The second day here dawned cool and overcast at Lucerne. We checked the weather before heading out to get the car rental only to find cold and snow forecast along the way May 16th? Snow? This was particularly unwelcome as we’d be heading into the mountains toward the Matterhorn.
Sure enough, as we approached the Grimsel Pass an hour and a half later we saw two signs indicating that the Pass was closed due to weather. Disbelieving (or wanting to) we continued on, finally stopping at a restaurant – hotel to ask if it were true. “It were.” We turned and retraced our steps (rolls?), having already driven through one mountain pass full of new snow and snow actively falling around us. It was beautiful, but the hairpin turns were enough to turn the hairpin gray.
Looking for another way, we stopped at a roadside help station (with coffee!). They too were closed, and when we returned to the car I could not figure out how to get it into reverse. Lovely. We pushed it back – carefully – onto the mountain road, then jumped in and continued on our way.
Later on the trip we made it through another pass on a car-train. That was a new one for me. Typical of my ‘out-of-it-ness’ in new experiences, we were actually sitting on the car-train ready to head through 12 kilometers of tunnel before I even realized we had arrived. Off we went, bouncing through a completely dark and noisy tube. We made it through. A successful passage.
After many further adventures that day, which I will not recount here out of mercy, we arrived at Tasch, a town just kilometers from Zermatt, the town at the foot of the Matterhorn. That eveningI took a walk through the town. To either side tower the Alps, some of them still snowcapped. It was cold with a light breeze. The sense of awe I felt looking up at these summits in the silence was wonderful. It felt like a re-setting of my visual and spiritual clock, a reconnecting with the amazing truth that creation is creation. It was that marvelous gift of having no desire to be anywhere other than where you are, to be completely present in that moment.
The next morning we took the train from the station next door to Zermatt. I walked through the town, ascending, ascending, past the skiers preparing for the slopes, past the church bells ringing and wild echoing through the air, past the tourists, and the resident moms gathering their children for school or errands, past the ancient wooden houses and the new chalets, past the waters rushing down off the mountains, until I turned a corner and got a clear view of the Matterhorn.

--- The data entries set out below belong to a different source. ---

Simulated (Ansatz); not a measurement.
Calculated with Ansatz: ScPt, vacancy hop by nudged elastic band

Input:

It is, in the best sense of the word, extreme. Extreme in the sense of being fully and radically and only itself, an attribute that would be shared with all of creation were it not for our compromises with mediocrity and acceptance of less than the full grace poured out our way at every moment from the source of this and every mountain – and every valley as well.
It was, in the original sense of the word, awesome, beyond the telling, worth the gazing, simply beautiful.